Creating simple relativity plots
Jared Fowler
simple_pretty_relativities.Rmd
The function pretty_relativities()
creates a plot to
show the fit of the desired predictor. A different plot will be
generated depending on the class of the variable.
Pre-processing
A critical step for this package to work is to set all categorical predictors as factors.
library(dplyr)
library(prettyglm)
data('titanic')
# Easy way to convert multiple columns to a factor.
columns_to_factor <- c('Pclass',
'Sex',
'Cabin',
'Embarked',
'Cabintype')
meanage <- base::mean(titanic$Age, na.rm=T)
titanic <- titanic %>%
dplyr::mutate_at(columns_to_factor, list(~factor(.))) %>%
dplyr::mutate(Age =base::ifelse(is.na(Age)==T,meanage,Age)) %>%
dplyr::mutate(Age_Cat = prettyglm::cut3(Age, levels.mean = TRUE, g =10))
# Build a basic glm
survival_model <- stats::glm(Survived ~ Pclass +
Sex +
Fare +
Age_Cat +
Embarked +
SibSp +
Parch,
data = titanic,
family = binomial(link = 'logit'))
Plot coefficients
A model relativity is a transform of the model estimate. By default
pretty_relativities()
uses ‘exp(estimate)-1’ which is
useful for GLM’s which use a log or logit link function.

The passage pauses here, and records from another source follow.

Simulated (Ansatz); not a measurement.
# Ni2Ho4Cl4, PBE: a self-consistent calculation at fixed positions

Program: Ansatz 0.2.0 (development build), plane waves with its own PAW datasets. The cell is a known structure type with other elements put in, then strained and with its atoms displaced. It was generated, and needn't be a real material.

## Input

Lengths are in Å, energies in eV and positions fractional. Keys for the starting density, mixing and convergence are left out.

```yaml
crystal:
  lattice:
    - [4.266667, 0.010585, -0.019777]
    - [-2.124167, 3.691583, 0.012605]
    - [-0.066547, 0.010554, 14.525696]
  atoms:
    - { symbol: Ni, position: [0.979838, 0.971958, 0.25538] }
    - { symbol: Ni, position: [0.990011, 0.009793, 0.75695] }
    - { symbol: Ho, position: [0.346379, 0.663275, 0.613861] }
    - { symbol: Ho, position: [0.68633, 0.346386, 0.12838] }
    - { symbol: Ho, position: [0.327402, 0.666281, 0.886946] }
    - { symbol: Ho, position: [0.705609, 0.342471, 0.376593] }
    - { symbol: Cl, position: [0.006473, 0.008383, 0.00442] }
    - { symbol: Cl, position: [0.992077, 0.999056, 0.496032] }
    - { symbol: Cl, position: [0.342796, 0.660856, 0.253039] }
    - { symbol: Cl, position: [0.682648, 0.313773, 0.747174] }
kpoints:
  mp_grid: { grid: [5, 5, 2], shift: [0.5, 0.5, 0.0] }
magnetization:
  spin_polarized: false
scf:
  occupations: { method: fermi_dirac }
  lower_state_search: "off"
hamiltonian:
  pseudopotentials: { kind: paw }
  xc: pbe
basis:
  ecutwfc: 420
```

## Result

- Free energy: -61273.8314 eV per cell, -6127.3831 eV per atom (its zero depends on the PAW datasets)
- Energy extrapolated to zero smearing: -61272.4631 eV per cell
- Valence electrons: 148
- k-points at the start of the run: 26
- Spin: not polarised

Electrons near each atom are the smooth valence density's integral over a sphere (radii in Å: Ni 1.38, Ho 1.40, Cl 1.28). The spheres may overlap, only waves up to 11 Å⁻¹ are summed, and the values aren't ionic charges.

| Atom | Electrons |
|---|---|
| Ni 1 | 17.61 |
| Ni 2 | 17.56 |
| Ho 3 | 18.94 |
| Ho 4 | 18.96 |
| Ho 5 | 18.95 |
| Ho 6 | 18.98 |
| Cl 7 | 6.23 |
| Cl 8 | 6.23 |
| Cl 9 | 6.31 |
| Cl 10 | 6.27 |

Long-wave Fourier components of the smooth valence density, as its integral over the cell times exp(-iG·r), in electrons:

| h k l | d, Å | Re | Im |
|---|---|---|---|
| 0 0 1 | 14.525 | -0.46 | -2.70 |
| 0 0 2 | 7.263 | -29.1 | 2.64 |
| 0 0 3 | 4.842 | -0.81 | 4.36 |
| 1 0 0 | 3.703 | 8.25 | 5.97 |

The term ‘relativity’ is some times referred to as “odds-ratio” or
“Likelihood”. You can customize the label with the
relativity_label
input.
For categorical variables pretty_relativities()
creates
an interactive duel axis plot, which plots the fitted relativity on one
y axis, and the number of records in that category on the other y
axis.
pretty_relativities(feature_to_plot= 'Embarked',
model_object = survival_model,
relativity_label = 'Liklihood of Survival'
)
If you want to plot a categorical variable on a numeric axis. You can
set plot_factor_as_numeric
equal to TRUE.
pretty_relativities(feature_to_plot= 'Age_Cat',
model_object = survival_model,
relativity_label = 'Liklihood of Survival',
plot_factor_as_numeric = T
)
For continuous variables pretty_relativities()
will plot
the relativity over the variables range, and the density of that
variable on a duel axis.
If desired you can cut off the tail end of the distributions with
upper_percentile_to_cut
or
lower_percentile_to_cut
.
pretty_relativities(feature_to_plot= 'Fare',
model_object = survival_model,
relativity_label = 'Liklihood of Survival',
upper_percentile_to_cut = 0.1)